Italian Soccer Union Head Says Gay Players Should Stay Closeted

In what appears to be a pattern of concern-trolling by players’ representatives in European soccer, the chief of the Italian players’ union, Damiano Tommasi, has advised against gay players coming out of the closet on the grounds that it would violate the sanctity of the locker room:

Homosexuality is still a taboo in football in the sense that there is a different kind of cohabitation to other professions. Expressing your personal sexuality is difficult in every professional environment and even more so for a footballer who shares a changing room with his team-mates, and hence also his intimacy with others. In our world it could cause embarrassment. In a sport in which you get undressed it could cause an extra difficulty in cohabitation. In other professions such as journalists or bank employees, this doesn’t happen.For them it’s easier to express themselves. But from a personal point of view, I think you can live without showing your own tendencies or you can do so in a discreet manner.

Let’s be clear: this isn’t about protecting gay players from having to feel strange and different. This is about protecting straight players from having to face their anxieties — and find out they might be false. This is about the false idea that locker rooms are already sexually neutral zones, because when it’s heterosexuality, it’s neutral and doesn’t make anyone uncomfortable, but if the specter of gayness creeps in everything is confused and weird and overwhelming. This is about the deeply illogical idea that if someone behaved in a dignified and professional fashion while they were in the closet, that they’ll suddenly become a sexual harasser upon coming out, an event that usually accords with people wanting to reassure their friends and family and coworkers that everything about them is still essentially the same.

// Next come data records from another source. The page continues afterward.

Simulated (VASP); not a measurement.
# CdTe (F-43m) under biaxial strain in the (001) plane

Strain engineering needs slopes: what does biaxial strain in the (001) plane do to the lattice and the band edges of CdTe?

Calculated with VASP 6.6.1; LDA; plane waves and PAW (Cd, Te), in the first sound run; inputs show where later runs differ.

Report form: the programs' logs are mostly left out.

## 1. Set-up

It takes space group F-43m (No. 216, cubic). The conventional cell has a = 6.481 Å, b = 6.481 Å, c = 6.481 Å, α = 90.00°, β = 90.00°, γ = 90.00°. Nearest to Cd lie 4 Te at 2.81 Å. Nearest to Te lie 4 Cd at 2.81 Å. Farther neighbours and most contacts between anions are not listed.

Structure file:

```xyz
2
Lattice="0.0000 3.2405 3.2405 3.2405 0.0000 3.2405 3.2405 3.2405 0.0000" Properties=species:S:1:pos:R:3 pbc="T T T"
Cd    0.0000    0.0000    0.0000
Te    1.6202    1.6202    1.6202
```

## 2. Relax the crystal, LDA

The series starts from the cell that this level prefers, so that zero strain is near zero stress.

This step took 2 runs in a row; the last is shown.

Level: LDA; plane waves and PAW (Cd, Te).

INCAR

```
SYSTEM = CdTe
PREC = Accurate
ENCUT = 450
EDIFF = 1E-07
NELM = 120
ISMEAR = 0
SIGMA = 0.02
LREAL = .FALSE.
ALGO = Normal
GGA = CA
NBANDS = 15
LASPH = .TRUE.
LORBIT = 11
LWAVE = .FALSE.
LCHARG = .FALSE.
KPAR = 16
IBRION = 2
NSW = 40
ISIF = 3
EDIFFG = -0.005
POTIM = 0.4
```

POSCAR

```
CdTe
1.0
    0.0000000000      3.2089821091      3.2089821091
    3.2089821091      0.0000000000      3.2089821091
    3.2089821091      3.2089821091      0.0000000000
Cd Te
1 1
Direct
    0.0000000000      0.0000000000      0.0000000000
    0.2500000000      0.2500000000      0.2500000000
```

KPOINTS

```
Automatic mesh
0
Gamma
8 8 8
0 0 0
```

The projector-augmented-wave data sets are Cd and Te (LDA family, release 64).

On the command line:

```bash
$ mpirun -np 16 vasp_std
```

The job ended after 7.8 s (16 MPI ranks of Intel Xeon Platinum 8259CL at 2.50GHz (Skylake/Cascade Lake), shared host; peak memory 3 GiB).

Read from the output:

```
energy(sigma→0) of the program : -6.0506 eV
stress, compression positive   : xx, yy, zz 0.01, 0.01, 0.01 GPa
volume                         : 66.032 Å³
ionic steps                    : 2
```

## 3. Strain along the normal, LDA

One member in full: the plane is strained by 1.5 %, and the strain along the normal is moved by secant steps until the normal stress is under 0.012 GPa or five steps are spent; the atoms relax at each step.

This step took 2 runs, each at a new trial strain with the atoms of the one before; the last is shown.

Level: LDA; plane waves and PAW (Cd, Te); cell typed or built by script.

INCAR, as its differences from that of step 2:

This is the same kind of false expression of concern that happened back in August when Philipp Lahm, who captains the German national team, warned in his published autobiography that if gay players came out, they would be harassed into suicide. His only evidence for this, of course, as my colleague Zack Ford pointed out, was a teammate who killed himself over the fear that he would be arrested for sexual assault. And even if he’d had an actual example, this would be an argument about straight homophobes, not gay people living their lives openly and honestly.

In a way, this is a victory for gay people. There are no legitimate objections about the threat gay people pose to straight society. So homophobes have to find convoluted ways to pretend they care about the well-being of gay people instead. But it’s still kind of depressing.